Figure 3. Energy spectra for 24Mg and ${}_{\,{\rm{\Lambda }}}^{25}$ Mg. The observed data and calculated ones are labeled by ‘exp' and ‘cal', respectively. The reduced E2 transition rates are indicated by solid arrows and the configurations of the rotational bands are indicated by dashed lines. The experimental data are taken from [61] for 24Mg. |
Figure 4. Same as figure 3, but for 28Si and ${}_{\,{\rm{\Lambda }}}^{29}$ Si. |
According to figure 3, it is indicated that for the ground-state band of 24Mg, the current model gives reasonable energy levels and E2 transition rates in comparison with the observed ones. The addition of a Λ hyperon onto the sΛ orbital forms a positive-parity band with the configuration 24Mg $\bigotimes $ ${\rm{\Lambda }}$[000]${\tfrac{1}{2}}^{+}$, and this rotational band is slightly stretched compared to the calculated ground-state band of 24Mg, which indicates the shrinkage effect of the Λ hyperon. It must be emphasized that, the similar results have been obtained in the 5DCH model [45] and AMD [21]. In addition, there are three negative-parity bands with the band heads at 9.0 MeV, 12.4 MeV and 11.6 MeV for the configurations 24Mg $\bigotimes $ ${\rm{\Lambda }}$[110]${\tfrac{1}{2}}^{-}$, 24Mg $\bigotimes $ ${\rm{\Lambda }}$[101]${\tfrac{3}{2}}^{-}$ and 24Mg $\bigotimes $ ${\rm{\Lambda }}$[101]${\tfrac{1}{2}}^{-}$, respectively. The band of the configuration 24Mg $\bigotimes $ ${\rm{\Lambda }}$[110]${\tfrac{1}{2}}^{-}$ is obviously lower than the ones of other two configurations, because the Λ hyperon on the orbital ${\rm{\Lambda }}$[110]${\tfrac{1}{2}}^{-}$ is prolately distributed and so is the core nucleus 24Mg, which leads to a comparatively stronger attraction.

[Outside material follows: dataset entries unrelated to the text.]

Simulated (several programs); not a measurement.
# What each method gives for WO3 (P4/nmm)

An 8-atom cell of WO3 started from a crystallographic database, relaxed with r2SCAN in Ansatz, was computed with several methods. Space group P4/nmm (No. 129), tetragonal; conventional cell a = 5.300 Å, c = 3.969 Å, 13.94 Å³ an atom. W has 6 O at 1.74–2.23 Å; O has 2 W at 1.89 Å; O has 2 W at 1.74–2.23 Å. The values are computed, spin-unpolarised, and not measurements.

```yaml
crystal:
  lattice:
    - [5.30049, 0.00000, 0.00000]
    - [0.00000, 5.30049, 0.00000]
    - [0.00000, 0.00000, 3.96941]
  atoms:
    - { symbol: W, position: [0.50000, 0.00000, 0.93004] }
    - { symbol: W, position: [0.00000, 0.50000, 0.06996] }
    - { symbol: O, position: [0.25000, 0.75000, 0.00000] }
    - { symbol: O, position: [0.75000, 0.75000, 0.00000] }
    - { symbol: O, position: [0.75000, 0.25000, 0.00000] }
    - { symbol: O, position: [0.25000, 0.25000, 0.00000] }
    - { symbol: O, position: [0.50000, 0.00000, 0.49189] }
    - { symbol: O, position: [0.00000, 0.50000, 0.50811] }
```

Figure 4 gives the energy spectra of 28Si and ${}_{\,{\rm{\Lambda }}}^{29}$ Si in a similar way as figure 3 does. The calculated energies of 4+ and 6+ states in the ground-state band of 28Si are obviously larger than the corresponding observed ones, and this may be due to the softness of the shape in γ direction which is not taken into consideration in this current work. Nevertheless, the calculated 2+ energy level and the E2 transition rates fit the observed ones well. Similar to the case of ${}_{\,{\rm{\Lambda }}}^{25}$ Mg, beside the positive-parity rotational band of 28Si $\bigotimes $ ${\rm{\Lambda }}$[000]${\tfrac{1}{2}}^{+}$, the configurations 28Si $\bigotimes $ ${\rm{\Lambda }}$[110]${\tfrac{1}{2}}^{-}$, 28Si $\bigotimes $ ${\rm{\Lambda }}$[101]${\tfrac{3}{2}}^{-}$ and 28Si $\bigotimes $ ${\rm{\Lambda }}$[101]${\tfrac{1}{2}}^{-}$ give three negative-parity rotational bands with the band heads at 13.3 MeV, 9.5 MeV and 9.5 MeV, respectively. In contrast to the case of ${}_{\,{\rm{\Lambda }}}^{25}$ Mg, band heads of configuration 28Si $\bigotimes $ ${\rm{\Lambda }}$[101]${\tfrac{3}{2}}^{-}$ and 28Si $\bigotimes $ ${\rm{\Lambda }}$[101]${\tfrac{1}{2}}^{-}$ are lower than that of 28Si $\bigotimes $ ${\rm{\Lambda }}$[110]${\tfrac{1}{2}}^{-}$, which is due to the fact that the core nucleus 28Si is oblately deformed and the coupling with the oblately distributed Λ hyperons leads to lower energy.
Beside the energy bands, the intra-band E2 transition rates are also presented in figures 3 and 4 waiting for testification by future experiments. In earlier researches such as the 5DCH model [45] and the AMD model [21], E2 transition rates of nuclear cores, denoted by cB(E2), are given to show the shrinkage effect of the configuration 24Mg $\bigotimes $ ${\rm{\Lambda }}$[000]${\tfrac{1}{2}}^{+}$. The 5DCH model shows that, for the E2 transition from ${2}_{1}^{+}$ state to ${0}_{1}^{+}$ state, cB(E2) is reduced by about 9% compared to B(E2) of 24Mg [45], while the AMD model shows such reduction is about 6% [21]. In our current work, cB(E2) is also calculated and it is reduced by about 9%, which indicates that the beyond SHF model is as reliable as the other models available on the market.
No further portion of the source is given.